Figure 2: Canonical GK on the 1966 cohort. The orange line is the real annual withdrawal. Red triangles mark CPR cuts (-10%), cyan triangles mark PR raises (+10%), and gray X marks WR freezes (the inflation bump was skipped). PR raises don't fire until the late 1980s — by then the portfolio has finally recovered enough that the (already-cut) withdrawal represents less than 80% of the initial 4% rate.

In this 30-year window, GK fires four CPR cuts, five PR raises, and three WR freezes. The cuts cluster in the 1970s: 1971, 1975, 1976, 1980 — exactly the years the parametric strategy was also snapping the withdrawal down. The mechanism is different: GK applies fixed 10% multiplicative cuts whereas the parametric strategy snaps to a fixed 5% rate. But the direction is the same.

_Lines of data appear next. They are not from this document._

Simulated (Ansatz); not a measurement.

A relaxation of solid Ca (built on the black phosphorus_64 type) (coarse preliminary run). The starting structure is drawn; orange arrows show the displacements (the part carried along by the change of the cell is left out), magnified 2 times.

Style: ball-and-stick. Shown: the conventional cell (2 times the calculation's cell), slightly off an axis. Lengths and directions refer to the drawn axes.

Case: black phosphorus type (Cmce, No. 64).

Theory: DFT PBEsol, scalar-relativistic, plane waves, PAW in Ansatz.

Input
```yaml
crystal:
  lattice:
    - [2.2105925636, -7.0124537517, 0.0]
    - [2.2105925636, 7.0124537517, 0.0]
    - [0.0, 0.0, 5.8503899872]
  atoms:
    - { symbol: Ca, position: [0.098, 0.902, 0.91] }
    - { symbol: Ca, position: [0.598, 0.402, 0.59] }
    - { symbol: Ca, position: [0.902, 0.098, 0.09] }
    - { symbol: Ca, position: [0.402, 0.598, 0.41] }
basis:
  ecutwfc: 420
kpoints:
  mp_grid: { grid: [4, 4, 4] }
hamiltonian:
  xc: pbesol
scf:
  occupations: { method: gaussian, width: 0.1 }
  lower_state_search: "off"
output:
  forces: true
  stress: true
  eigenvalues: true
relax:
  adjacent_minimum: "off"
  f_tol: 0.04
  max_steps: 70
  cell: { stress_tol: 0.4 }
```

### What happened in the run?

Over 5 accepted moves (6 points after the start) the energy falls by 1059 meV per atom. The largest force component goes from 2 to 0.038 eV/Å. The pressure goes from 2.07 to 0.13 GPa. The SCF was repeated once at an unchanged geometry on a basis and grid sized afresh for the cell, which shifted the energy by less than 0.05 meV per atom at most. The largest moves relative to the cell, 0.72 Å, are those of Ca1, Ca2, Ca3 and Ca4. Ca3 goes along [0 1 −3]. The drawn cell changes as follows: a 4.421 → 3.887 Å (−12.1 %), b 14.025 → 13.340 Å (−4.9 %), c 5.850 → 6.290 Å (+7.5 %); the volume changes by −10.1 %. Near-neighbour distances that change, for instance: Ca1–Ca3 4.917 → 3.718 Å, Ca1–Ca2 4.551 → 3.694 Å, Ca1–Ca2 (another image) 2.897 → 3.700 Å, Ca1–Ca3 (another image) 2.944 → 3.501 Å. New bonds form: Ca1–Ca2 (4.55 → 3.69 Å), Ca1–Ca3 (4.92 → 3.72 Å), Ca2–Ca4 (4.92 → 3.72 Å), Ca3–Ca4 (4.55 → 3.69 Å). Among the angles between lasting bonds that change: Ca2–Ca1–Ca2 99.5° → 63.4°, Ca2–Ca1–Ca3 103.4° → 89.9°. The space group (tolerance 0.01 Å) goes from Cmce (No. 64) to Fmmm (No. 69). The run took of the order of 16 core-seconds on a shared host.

The interesting feature of the GK trajectory is what happens between the trigger years. After a CPR cut, the new lower withdrawal carries forward (with the WR's freeze rule applied as needed). The 10% cut is permanent unless a later PR raise reverses it. This is the "cascading" nature of GK: one cut makes the next cut more likely if the portfolio keeps falling, because each cut shrinks the absolute withdrawal but the rate computation uses the post-withdrawal portfolio.

Compare this to parametric guardrails, which have no memory between years. The parametric strategy's withdrawal is recomputed from the current portfolio each year. If the portfolio recovers, the parametric strategy returns immediately to the target dollar amount. Canonical GK has to wait for the PR to fire which requires the rate to drop below 80% of initial, a much steeper recovery threshold.

6. Comparing the two

Here is the side-by-side, summarised:

Plotting both strategies on the same 1966 cohort makes the differences more clearly visible:

Figure 3: Both strategies on the 1966 cohort, same 4% initial withdrawal rate, $1M portfolio, 60/40 allocation. Parametric (green) changes responsively; canonical GK (orange) steps down through CPR cuts and waits for PR raises to recover. The dotted blue line is the constant $40K reference.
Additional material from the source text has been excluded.